Defusing Dramatic Conversations

Elsa suggests that we circle back to this tomorrow

Change happens. Maybe it’s a new strategic mandate, or altered priorities from customers, or realization that a technical approach won’t work. Your vendor disappears in a puff of smoke, you can’t be ready for unveiling at a conference so the deadline moves, your customer adds more requirements, your executive staff decide the feature should be a licensed extra. As a product manager, you get to be the bearer of bad news to a team that’s been busting hump to make the old plan happen.

The nicest, most reasonable, and most innovative human is still wrapped around an inner primate that doesn’t like change and reacts emotionally. Sometimes that reaction is suppressed, and sometimes it explodes all over everyone, igniting fires in weird places. Here are some tips for handling this situation.

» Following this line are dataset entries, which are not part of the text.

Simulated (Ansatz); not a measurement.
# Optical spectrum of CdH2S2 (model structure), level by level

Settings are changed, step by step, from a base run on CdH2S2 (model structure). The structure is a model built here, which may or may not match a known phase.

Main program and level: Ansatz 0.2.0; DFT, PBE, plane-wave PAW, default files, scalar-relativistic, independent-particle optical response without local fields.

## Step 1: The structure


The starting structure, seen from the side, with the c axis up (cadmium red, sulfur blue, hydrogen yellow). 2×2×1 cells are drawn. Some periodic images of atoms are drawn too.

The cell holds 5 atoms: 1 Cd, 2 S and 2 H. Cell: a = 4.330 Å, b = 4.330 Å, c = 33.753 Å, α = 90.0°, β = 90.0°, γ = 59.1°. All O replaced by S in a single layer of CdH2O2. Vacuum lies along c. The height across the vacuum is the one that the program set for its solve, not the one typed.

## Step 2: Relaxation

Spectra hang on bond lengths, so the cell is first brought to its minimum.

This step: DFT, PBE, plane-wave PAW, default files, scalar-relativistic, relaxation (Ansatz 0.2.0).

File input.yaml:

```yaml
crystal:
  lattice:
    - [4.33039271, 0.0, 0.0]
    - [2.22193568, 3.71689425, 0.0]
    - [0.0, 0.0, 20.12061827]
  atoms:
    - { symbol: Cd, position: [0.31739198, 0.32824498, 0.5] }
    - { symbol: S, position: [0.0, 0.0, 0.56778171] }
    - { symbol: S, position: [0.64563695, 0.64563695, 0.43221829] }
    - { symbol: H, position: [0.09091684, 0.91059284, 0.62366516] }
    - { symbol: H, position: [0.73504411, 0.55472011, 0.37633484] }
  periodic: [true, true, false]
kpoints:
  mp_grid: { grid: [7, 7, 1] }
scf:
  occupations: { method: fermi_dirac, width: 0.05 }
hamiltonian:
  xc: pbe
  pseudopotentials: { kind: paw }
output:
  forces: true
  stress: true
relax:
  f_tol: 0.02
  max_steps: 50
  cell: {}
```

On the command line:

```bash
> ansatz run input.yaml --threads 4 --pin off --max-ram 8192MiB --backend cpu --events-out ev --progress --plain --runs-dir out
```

Communicate the change clearly and without emotion. This is hard because you are also human, and have to process your own emotions before you can help the team. So, step one is to use your schedule. Do not be a fast pipe of bad news. Take the news, go yell at your cat or run around the park or do what you need to do, and then communicate to the team. The goal of this is not to make you feel better. Rather, it is to get you out of your own head so you can effectively communicate what the team needs.

Don’t take too much time on this, because your upstream chain of command is going to assume that everyone is cheerily working to the new plan instantly from the point when they made a decision. Some people in charge of oil tankers think they’re steering ski boats, oh well. You’ve probably got half a day or so to prepare your message. Assuming it wasn’t delivered for you in an all-hands or by your engineering manager counterpart.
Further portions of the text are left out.